Metadata-Version: 2.1
Name: bit-counter
Version: 0.2.0
Classifier: Programming Language :: Rust
Classifier: Programming Language :: Python :: Implementation :: CPython
Classifier: Programming Language :: Python :: Implementation :: PyPy
License-File: LICENSE.md
Requires-Python: >=3.7
Description-Content-Type: text/markdown; charset=UTF-8; variant=GFM

# bit-counter

Package for counting the number of one bits in a numpy array of uint8 values.
Implemented as a Python module using Rust, providing high performance counting.


## Building

To build this package an installation of Rust and Python with the [maturin](https://maturin.rs/)
package is required. The Maturin documentation on [maturin local development](https://maturin.rs/develop.html) is a useful reference for more details.
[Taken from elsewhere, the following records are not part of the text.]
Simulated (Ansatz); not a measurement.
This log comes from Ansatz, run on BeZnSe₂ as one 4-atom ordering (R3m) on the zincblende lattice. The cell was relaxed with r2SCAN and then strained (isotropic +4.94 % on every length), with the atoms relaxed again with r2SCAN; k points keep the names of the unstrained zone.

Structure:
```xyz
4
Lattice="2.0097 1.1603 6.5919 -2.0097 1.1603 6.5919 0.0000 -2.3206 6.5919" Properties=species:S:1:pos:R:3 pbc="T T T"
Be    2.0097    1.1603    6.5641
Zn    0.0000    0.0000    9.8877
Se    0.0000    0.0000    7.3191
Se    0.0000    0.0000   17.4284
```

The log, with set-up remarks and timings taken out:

This project is configured by default to target CPUs with the [POPCNT](https://en.wikipedia.org/wiki/SSE4#POPCNT_and_LZCNT) instruction.
The builds available on PyPI have been built with this configuration.
If you require a version for an older CPU without `popcnt` support, build with
the RUSTFLAGS environment variable to exclude the `popcnt` target-feature.
i.e. `RUSTFLAGS='-C target-feature=-popcnt' maturin build -r`.

By default the bit counting is done with a parallel map across all available
CPUs through the use of [rayon](https://docs.rs/rayon/latest/rayon/). Number of threads
can be configured with the environment variable `RAYON_NUM_THREADS`.


## Example usage

    import numpy as np
    from bit_counter import count_ones

    arr = np.packbits(np.random.choice([True, False], 1000000))

    count_of_true_values = count_ones(arr)


## Performance

When built to target a CPU with `popcnt` support the `count_ones` method
provided is substantially faster than a naive `np.unpackbits(arr).sum()`.
The `count_ones` method also doesn't require unpacking the bit packed numpy
array, so doesn't require any addtional memory to do the calculation.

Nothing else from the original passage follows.